Robert I. Rotberg: Why Mandela changed his line up
Tuesday, April 9, 1996 | 11:59 a.m.
PRESIDENT Nelson Mandela's recent sudden reshuffle of his Cabinet of national unity strengthens Deputy President Thabo Mbeki's position as heir apparent. Mr. Mbeki's forceful hand was behind the sacking of Dr. Pallo Jordan, a popular figure in the African National Congress (ANC) and minister of posts, telecommunications, and broadcasting, and the placing of key colleagues into other ministerial positions.
Mr. Jordan is an Mbeki rival and antagonist of long standing from the intellectual left. He is believed to have irked President Mandela by opposing his reconciliation policies toward Afrikaners, especially with regard to the continued use of Afrikaans on state-controlled television and in the schools and Army. He also spoke out against clauses in the new Constitution (still being debated in South Africa) that would sacrifice the civil liberties for which the ANC fought, substituting provisions that could help combat crime.
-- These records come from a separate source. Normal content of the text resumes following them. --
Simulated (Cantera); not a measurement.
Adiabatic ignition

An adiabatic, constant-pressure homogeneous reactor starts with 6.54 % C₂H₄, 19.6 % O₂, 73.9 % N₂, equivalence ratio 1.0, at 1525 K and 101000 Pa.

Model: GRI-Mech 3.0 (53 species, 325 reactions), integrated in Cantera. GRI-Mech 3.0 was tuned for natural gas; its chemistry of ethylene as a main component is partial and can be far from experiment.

Jordan and Mbeki clashed most decisively in 1994 and 1995, when Mbeki sought a guaranteed slot on South African TV to put forward the views of the ANC and extol its accomplishments. Jordan opposed anything that smacked of government interference with a free press and media.
In the Cabinet reshuffle, Trevor Manuel, minister of trade and industry, becomes minister of finance. Mr. Manuel is a technocrat with limited political following. He replaces Chris Liebenberg, an independent white banker, who resigned when it was clear that the finance ministry was becoming politicized.
Manuel's approach to managing the South African economy should prove little different than that of Mr. Liebenberg. Both are market-oriented. Both sought a more open trading regime, and Manuel promoted the lowering of South Africa's high tariff barriers against its poorer neighbors, like Zimbabwe.
The South African corporate community nevertheless favored the promotion of Alec Erwin, former Communist trade unionist and deputy minister of finance, to Liebenberg's post. Instead, he was given Manuel's old trade and industry position, presumably to strengthen Mbeki's own control over the government and the key economy ministry.
Mr. Erwin had impressed businesspeople and the international finance community with his keen awareness of South Africa's urgent need for job growth. (More than 40 percent of all South Africans are unemployed.) Despite his background, he favored market competition and an end to state intervention.
The sharpest words in Mandela's announcement of the reshuffle were reserved for the much trumpeted Reconstruction and Development Program (RDP). He acknowledged the failure to date of that initiative, directed by Minister without Portfolio Jay Naidoo. Too few houses have been built (the target is 1 million in 10 years), too few schools constructed and equipped, and too few jobs created. (In fact, there appears to have been a net job loss in the past year.) Mandela moved Mr. Naidoo, nevertheless, into Jordan's post.
The RDP office and team, however, were retained, but under Mbeki. They will be linked more closely with Mbeki's own economic advisers. The deputy president, both through the RDP office and through his relationship with the new minister of finance, will have a commanding role in promoting economic change and delivering results popular with the public.
Mandela's reshuffle served Mbeki's political interests, and focused the succession race in a manner that Mandela has favored from the beginning of black rule. By sacking Jordan unceremoniously, and thus departing unexpectedly from his usual support of old colleagues, the president also showed that he can be tough and decisive. He put other members of the Cabinet on notice that too much outspoken disagreement with the head man was dangerous. Mbeki may want that precedent to survive into his own presidency.